If you’ve read a culture column with The Fader, Vogue (update: wishing I asked about interviewing with Anna Wintour), The Village Voice, or Pitchfork you may be familiar with Alex Frank. As a writer and editor, Alex has covered everything, drag character Joanne the Scammer, Dolly Parton, Bonnie Raitt, Aretha Franklin, and Ye’s bizarre listening party in Wyoming. These profiles are written with the reader steadily at the forefront of his mind. Writing “like he speaks” grounds his interviews and personalizes them in a way we find to be approachable, entertaining, and real.
Turning the table, we were extremely happy to interview this interviewer. This q&a is our ninth interview in the series (see previous conversations here) and we continue to analyze and highlight those active in music and the arts community. Ultimately, we hope to bring those making, reading, and listening to art closer to the process and to collaborators.
Lastly, are we really ready for Rihanna’s reggae album?*
Q Can you define culture criticism/journalism?
It’s a carefully thought-through and deliberately written version of what we all as humans seem to do, which is think about, talk about, and debate about art. I don’t really know why humans like to do this, but they do, so I’m pretty lucky to get paid to do something so essential.
Q Why do we need critique?
We need it because while almost everyone cares deeply about some kind of art, not everyone has the headspace to sit at a computer to process their ideas about it. All kinds of people want to engage in the conversation and reading criticism gives anyone an opportunity to do so in a really focused way. Maybe these ideas have been floating around the reader’s head, too. It’s exciting for them to see them well articulated in print. I hope it can make art better, too. If artists know there are people out there paying insanely close attention perhaps it motivates them to be their best.
Q Your thoughts on the current music/entertainment journalism environment?

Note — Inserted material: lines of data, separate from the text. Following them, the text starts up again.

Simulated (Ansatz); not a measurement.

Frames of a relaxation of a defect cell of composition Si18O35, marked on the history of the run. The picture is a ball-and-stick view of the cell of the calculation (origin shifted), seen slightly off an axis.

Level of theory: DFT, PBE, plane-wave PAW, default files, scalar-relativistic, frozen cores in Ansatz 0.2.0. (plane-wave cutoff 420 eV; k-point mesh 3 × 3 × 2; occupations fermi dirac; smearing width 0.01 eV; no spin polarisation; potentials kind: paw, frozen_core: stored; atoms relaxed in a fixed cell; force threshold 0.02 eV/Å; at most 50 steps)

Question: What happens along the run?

A big question but, for the most part, I love so much of what I see happening out there. Writers like Lindsay Zoladz, Vanessa Grigoriadis, Doreen St. Felix, Reggie Ugwu, Gayle Wald, Robin Givhan, Wesley Morris, and so many other people all do work that thrills me and makes me think in new and exciting ways.
I do read a lot of writing that seems like a strung together thread of what the writer has seen on Twitter. This is both safe (it’s less scary to put yourself out there when you’re using ideas that have already been crowd-tested on social media), elitist, and boring. I also read a lot of writing that has the influence of academia and uses jargon that I don’t understand. I much prefer people who write clearly, like they speak. I do wish there was less of all of that.
Q Per your conversation with Thora Siemsen (The Creative Independent), are your ideas on accessibility radical or rare? Generally well-received?
I’m not sure, but I just know that the rule for me is basically always to write like you speak, or a cleaned up and deliberate version of how you speak. I believe in using $1 words instead of $20 words, and I think if you read a piece of writing out loud, it should sound good. I would like to say that this is merely an ideal for me: I often fail to live up to my own standards but it’s valuable for me to do my best at this. It’s always clarified things for me.
Q Why do you think music, fashion, art needs to be accessible?
I just think writing is meant to be read, and it’s hard to read writing that’s hard to read.
Q Are your interviews generally done in person?
It’s a mixed bag but I do my best to get the best and most access I can.
Q Favorite music critics or texts?
I love Ellen Willis, because she does what I think is very important, which is thinks for herself. I love Oliver Sacks’s Musicophilia. I love Pulphead by John Jeremiah Sullivan. I mostly read a lot of old profile writing and essays by people like Lillian Ross, Janet Malcolm, Renata Adler, Truman Capote, and probably most importantly, my hero and the love of my life Gore Vidal. I love that high-toned New York writing from the 20th century and just wish I was as good. It’s so useful to read writers who are way better than you are.
Q What are you reading this fall?
Andrew Sean Greer’s Less and Janet Malcolm’s Iphigenia in Forest Hills, a riveting book about a murder trial from my favorite nonfiction writer. I also bought a book version of Truman Capote’s New Yorker profile of Marlon Brando in the 1950s, and it’s a masterclass in profile writing. I’ve also been reading nature writing by Gavin Maxwell because I am trying to get better at describing the scenery in my stories.
Q What title would fit best documentarian, curator, or purveyor of the arts?
I guess storyteller? It’s cheesy, I know, but it works fine.
Q What are you working on or looking forward to in music?
I will hopefully get to do some year end list writing for Pitchfork which I really enjoy doing. I love looking back on the year in terms of music and getting to write about albums with a little distance from them. Usually, you have to write about them as soon as they come out. I’m also excited for Rihanna’s reggae album*.
Q Any interest in putting out a collection of your writing?
I wish people cared that much! But I actually don’t even know if what I do lends itself to that kind of reading. Do people want to read a random collection of profiles? I’d love to find a new topic that I feel like is deserving of a full-length book. [We’ll be reading!]